Here is your dose of “The Weekly Picks” , a curated list of what I’m enjoying.
This week's edition is dedicated to a truly deviant way of thinking.
A 20 second summary of what you can find more about down bellow:
🛑 Beau Lotto on halting judgement
🤔 Ideas to change your mind
✍️ Notes from Prince Harry’s Ghostwriter
🏠 Alternative designs: Habitat 67
Beau Lotto on halting judgement
“The key is to choose to look away from the meanings we have been layering onto stimuli. Stop your reflexive response with awareness… as one can do when one is able to see the cause of a reflex. Someone bumps into you on the street. Your first automatic response could be: What an asshole! That is “A.” But just stop. Don’t go to A. Go to not-A. Perhaps the person who bumped into me is ill; that’s why they stumbled, and they may need help. Or they may indeed be an asshole. Don’t know more. Stopping gives you the chance of knowing less, of halting the perception-narrowing force of the cognitive biases that we are always trying to confirm, of taking the jerk out of the knee-jerk and sitting with the meaninglessness of the stimuli, even if it doesn’t feel meaningless.”
— Beau Lotto in Deviate: The Science of Seeing Differently
Ideas That Changed My Life by Morgan Housel
You invest years in learning new things, but when you look back, you realize that only about ten major ideas have genuinely transformed your thinking and profoundly shaped your core beliefs. Here's what changed Morgan Housel's mind.
Here are my two favorite ideas from the blog post.
- Your personal experiences make up maybe 0.00000001% of what’s happened in the world but maybe 80% of how you think the world works.Personal experiences shape our biases. If you have experienced something, you understand it better than someone who has not. However, you may also overestimate the likelihood of it happening again or happening to others.
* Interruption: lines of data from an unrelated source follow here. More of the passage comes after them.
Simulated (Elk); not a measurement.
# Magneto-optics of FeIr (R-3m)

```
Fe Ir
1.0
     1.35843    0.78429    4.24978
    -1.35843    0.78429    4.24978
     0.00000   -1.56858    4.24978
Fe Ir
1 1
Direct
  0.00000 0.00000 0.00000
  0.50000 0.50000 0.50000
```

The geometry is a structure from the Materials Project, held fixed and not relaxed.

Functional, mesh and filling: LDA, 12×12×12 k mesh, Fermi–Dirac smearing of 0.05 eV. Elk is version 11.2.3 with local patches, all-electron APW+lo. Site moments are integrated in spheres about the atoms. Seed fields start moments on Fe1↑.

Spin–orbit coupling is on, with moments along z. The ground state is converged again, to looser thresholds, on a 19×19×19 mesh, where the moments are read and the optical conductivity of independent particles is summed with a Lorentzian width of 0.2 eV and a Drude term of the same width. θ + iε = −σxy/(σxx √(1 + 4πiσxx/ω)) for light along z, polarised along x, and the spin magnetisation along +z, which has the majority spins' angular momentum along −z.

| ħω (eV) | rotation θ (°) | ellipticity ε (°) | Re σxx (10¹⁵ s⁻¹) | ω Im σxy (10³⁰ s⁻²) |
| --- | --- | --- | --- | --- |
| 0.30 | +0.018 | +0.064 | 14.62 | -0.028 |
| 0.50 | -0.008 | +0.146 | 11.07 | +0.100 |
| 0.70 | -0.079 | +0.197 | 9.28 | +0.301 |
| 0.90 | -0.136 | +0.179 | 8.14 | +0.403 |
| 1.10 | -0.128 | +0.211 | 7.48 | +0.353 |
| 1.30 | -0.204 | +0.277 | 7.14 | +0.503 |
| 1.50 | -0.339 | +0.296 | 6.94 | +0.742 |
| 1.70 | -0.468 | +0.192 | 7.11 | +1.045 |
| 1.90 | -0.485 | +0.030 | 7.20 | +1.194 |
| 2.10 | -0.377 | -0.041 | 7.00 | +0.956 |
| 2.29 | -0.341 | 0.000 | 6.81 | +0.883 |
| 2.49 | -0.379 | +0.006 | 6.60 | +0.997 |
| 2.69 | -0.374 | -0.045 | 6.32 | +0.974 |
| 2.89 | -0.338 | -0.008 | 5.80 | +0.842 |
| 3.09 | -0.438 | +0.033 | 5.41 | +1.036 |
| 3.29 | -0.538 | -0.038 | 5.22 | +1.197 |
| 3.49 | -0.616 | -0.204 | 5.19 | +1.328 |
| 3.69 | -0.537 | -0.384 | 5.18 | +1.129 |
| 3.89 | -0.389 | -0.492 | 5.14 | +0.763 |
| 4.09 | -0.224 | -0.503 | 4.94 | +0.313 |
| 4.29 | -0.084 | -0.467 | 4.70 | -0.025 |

- Everything’s been done before. The scenes change but the behaviors and outcomes don’t. Historian Niall Ferguson argues that we can learn from the experiences of the dead, who outnumber the living 14 to 1. Their experiences show that they tried everything we're trying today, faced competition, and battled unsuccessfully against reversion to the mean. They learned that popular things are most competitive and therefore most dangerous. History is useful as a benchmark for how people react to risk and incentives over time, but not as a guide to the future based on specific events.
Notes from Prince Harry’s Ghostwriter
That’s the mystic paradox of ghostwriting: you’re inherent and nowhere; vital and invisible. To borrow an image from William Gass, you’re the air in someone else’s trumpet."

Habitat 67 by Safdie Architects
The major theme exhibition of the 1967 World Exposition in Montréal was called Habitat. It was a groundbreaking demonstration that introduced the design and construction of three-dimensional prefabricated housing units. Habitat aimed to combine residential, commercial, and institutional functions to create a vibrant neighborhood and offer the comforts of a single-family home in a flexible and cost-effective form suitable for high population densities and limited budgets.
Recently, Moshe Safdie's visionary Habitat 67 was brought to life with cutting-edge technology by Epic Games and Neoscape, allowing a new generation to experience its full masterplan in real-time.